Configuration

Este conteúdo não está disponível em sua língua ainda.

All Pipe configuration lives under ~/.dataspoc-pipe/. This page covers the directory structure and the full pipeline YAML reference.

Directory structure

~/.dataspoc-pipe/
  config.yaml                        # Global defaults
  sources/                           # One JSON file per data source
    orders.json
    customers.json
  pipelines/                         # One YAML file per pipeline
    orders.yaml
    customers.yaml
  transforms/                        # Optional Python transform scripts
    orders.py

config.yaml

Global defaults applied to new pipelines:

defaults:
  compression: zstd
  partition_by: _extraction_date

Source config files

Each source has a JSON file in sources/ containing tap-specific configuration. The format depends on the Singer tap. Examples:

tap-csv (sources/orders.json):

{
  "csv_files_definition": [
    {
      "entity": "orders",
      "path": "/data/orders.csv",
      "keys": ["id"]
    }
  ]
}

tap-postgres (sources/customers.json):

{
  "host": "db.example.com",
  "port": 5432,
  "user": "readonly",
  "password": "${POSTGRES_PASSWORD}",
  "dbname": "production",
  "filter_schemas": "public"
}

Pipeline YAML reference

Each pipeline is defined in a YAML file at ~/.dataspoc-pipe/pipelines/<name>.yaml.

Full example

source:
  tap: tap-postgres
  config: /home/you/.dataspoc-pipe/sources/customers.json
  streams:
    - public-customers
    - public-orders

destination:
  bucket: s3://my-datalake
  path: raw
  partition_by: _extraction_date
  compression: zstd

incremental:
  enabled: true

schedule:
  cron: "0 */2 * * *"

Field reference

`source`

Field	Type	Required	Description
`source.tap`	string	yes	Singer tap command (e.g., `tap-postgres`, `tap-csv`)
`source.config`	string or dict	yes	Path to source JSON config file, or inline config dict
`source.streams`	list of strings	no	Filter to specific streams. `null` or omitted means all streams

The tap value is the exact command Pipe will execute as a subprocess. It must be available in your PATH.

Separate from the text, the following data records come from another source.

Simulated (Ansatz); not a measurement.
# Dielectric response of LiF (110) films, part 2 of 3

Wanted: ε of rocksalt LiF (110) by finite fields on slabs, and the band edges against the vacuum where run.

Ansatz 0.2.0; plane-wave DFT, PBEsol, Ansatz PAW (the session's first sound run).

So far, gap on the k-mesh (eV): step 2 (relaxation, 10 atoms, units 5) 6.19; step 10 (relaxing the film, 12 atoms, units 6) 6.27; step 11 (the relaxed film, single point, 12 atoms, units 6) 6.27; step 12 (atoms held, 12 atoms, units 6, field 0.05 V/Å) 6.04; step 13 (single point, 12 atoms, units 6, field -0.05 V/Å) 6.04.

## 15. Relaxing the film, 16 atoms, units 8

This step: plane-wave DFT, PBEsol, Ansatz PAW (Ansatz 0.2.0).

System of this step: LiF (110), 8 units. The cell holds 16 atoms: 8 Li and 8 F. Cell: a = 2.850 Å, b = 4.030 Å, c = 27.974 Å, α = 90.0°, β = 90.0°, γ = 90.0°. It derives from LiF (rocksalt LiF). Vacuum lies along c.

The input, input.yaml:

When config is a file path, Pipe passes it to the tap with --config. When it is an inline dict, Pipe writes it to a temporary file before execution.

# Path to file
source:
  tap: tap-csv
  config: /home/you/.dataspoc-pipe/sources/orders.json

# Inline config
source:
  tap: tap-csv
  config:
    csv_files_definition:
      - entity: orders
        path: /data/orders.csv
        keys: ["id"]

`destination`

Field	Type	Default	Description
`destination.bucket`	string	— (required)	Bucket URI: `s3://`, `gs://`, `az://`, or `file://`
`destination.path`	string	`raw`	Base path within the bucket
`destination.partition_by`	string	`_extraction_date`	Hive-style partition field
`destination.compression`	string	`zstd`	Parquet compression: `zstd`, `snappy`, `gzip`, or `none`

The final path for a table is:

<bucket>/<path>/<source>/<table>/dt=<partition_value>/<table>_0000.parquet

For example, with bucket: s3://my-lake and path: raw, a table called orders from tap-csv writes to:

s3://my-lake/raw/csv/orders/dt=2025-01-20/orders_0000.parquet

`incremental`

Field	Type	Default	Description
`incremental.enabled`	boolean	`false`	Enable Singer bookmark-based incremental extraction

When enabled, Pipe loads the previous state from the bucket before running the tap, and saves updated state after a successful run. See Incremental Extraction for details.

`schedule`

Field	Type	Default	Description
`schedule.cron`	string or null	`null`	Cron expression for automated scheduling

The cron expression follows standard 5-field cron format: minute hour day month weekday.

schedule:
  cron: "0 */2 * * *"    # Every 2 hours

Install the schedule with dataspoc-pipe schedule install. See Scheduling for details.

Transforms (convention-based)

Transforms are not configured in the YAML. Instead, if a file exists at:

~/.dataspoc-pipe/transforms/<pipeline_name>.py

and it defines a def transform(df) function, Pipe automatically applies it to each batch during ingestion. See Transforms for details.